Diz is a reckless teenage drifter living life on the run. Abandoned by his parents as a child, he looks out for himself and doesn’t accept handouts. He takes whatever he wants and runs. Jaded and determined to answer to no one, Diz lives a life marked by thievery and abandonment. Things change for Diz when he floats into a small town on the Snake River. There he is confronted by an unflappable old man named Marty and falls for Marty’s guarded granddaughter, Selah. When Diz robs a local drug-dealing crazy, he becomes the owner of a giant pile of cash and the target of two vicious killers.
Genre : Drama
Country : USA
Joel Courtney : Diz
Raleigh Cain : SelahTommy Cash : Marty
Director : N.D. Wilson
“Some places change things
some days, some people…
they can put a mark on you
that won’t ever wash off.”
Despite the limited budget, “The river thief” is blessed (sorry) with some brilliant impressions of the winding Snake River and other static nature scenes. In short, when looking at the technical side, it all looks professional enough. In terms of acting, it wasn’t too bad. Joel Courtney acts natural and convinces as the casual and spry Diz. Raleigh Cain is as passionate in her acting as Selah is in person, but sometimes it felt rather drab. And Tommy Cash is the oracle of the film. Nothing more nothing less. These are certainly not top performances, but they are at least better than those of the two gangsters Saul (Paul Johansson) and Clyde (Bas Rutten). And I don’t blame the actors themselves, but rather the script. It portrays these two figures in a fairly implausible and dumb way.

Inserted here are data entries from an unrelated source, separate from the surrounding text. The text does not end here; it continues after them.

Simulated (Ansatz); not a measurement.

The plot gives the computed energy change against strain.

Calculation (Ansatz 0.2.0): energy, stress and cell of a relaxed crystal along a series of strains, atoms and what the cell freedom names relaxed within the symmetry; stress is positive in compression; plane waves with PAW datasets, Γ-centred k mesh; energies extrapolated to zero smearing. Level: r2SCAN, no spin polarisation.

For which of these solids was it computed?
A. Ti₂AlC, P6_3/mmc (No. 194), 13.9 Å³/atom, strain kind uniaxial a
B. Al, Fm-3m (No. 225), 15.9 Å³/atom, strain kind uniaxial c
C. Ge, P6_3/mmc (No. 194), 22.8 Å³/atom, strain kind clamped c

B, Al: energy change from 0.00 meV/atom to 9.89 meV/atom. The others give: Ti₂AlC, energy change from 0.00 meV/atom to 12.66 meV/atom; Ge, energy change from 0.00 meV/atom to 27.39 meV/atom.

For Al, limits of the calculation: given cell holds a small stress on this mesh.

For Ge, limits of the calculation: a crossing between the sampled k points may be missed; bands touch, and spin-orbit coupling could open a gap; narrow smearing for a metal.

Unfortunately, the content of this film is similar to the way in which the Snake River runs. Slowly it proceeds without any significant, exciting or tense moment. I read some articles where they labeled this as a “Christian movie”. Well for me it didn’t feel like a Christian movie at all. Besides, each film can be interpreted in such a way that people say there’s some kind of religious message hiding in it. Marty being a moralist, who tries to learn Diz certain life values, doesn’t make this a Christian movie suddenly. But I can tell you without hesitation, the surprising denouement totally blew me away. Not because of its violent nature, but mainly because I didn’t see this one coming. So, allthough there are a few bombastic topics about gratitude, forgiveness and self-sacrifice, it all felt rather contrived and banal to me. And even if there would be a deeper meaning hiding somewhere in this film, I guess it completely eluded me. Most likely there’ll be some philosophizing about this movie in theological circles. Unfortunately my intelligence falls short when talking about spirituality. Thank God.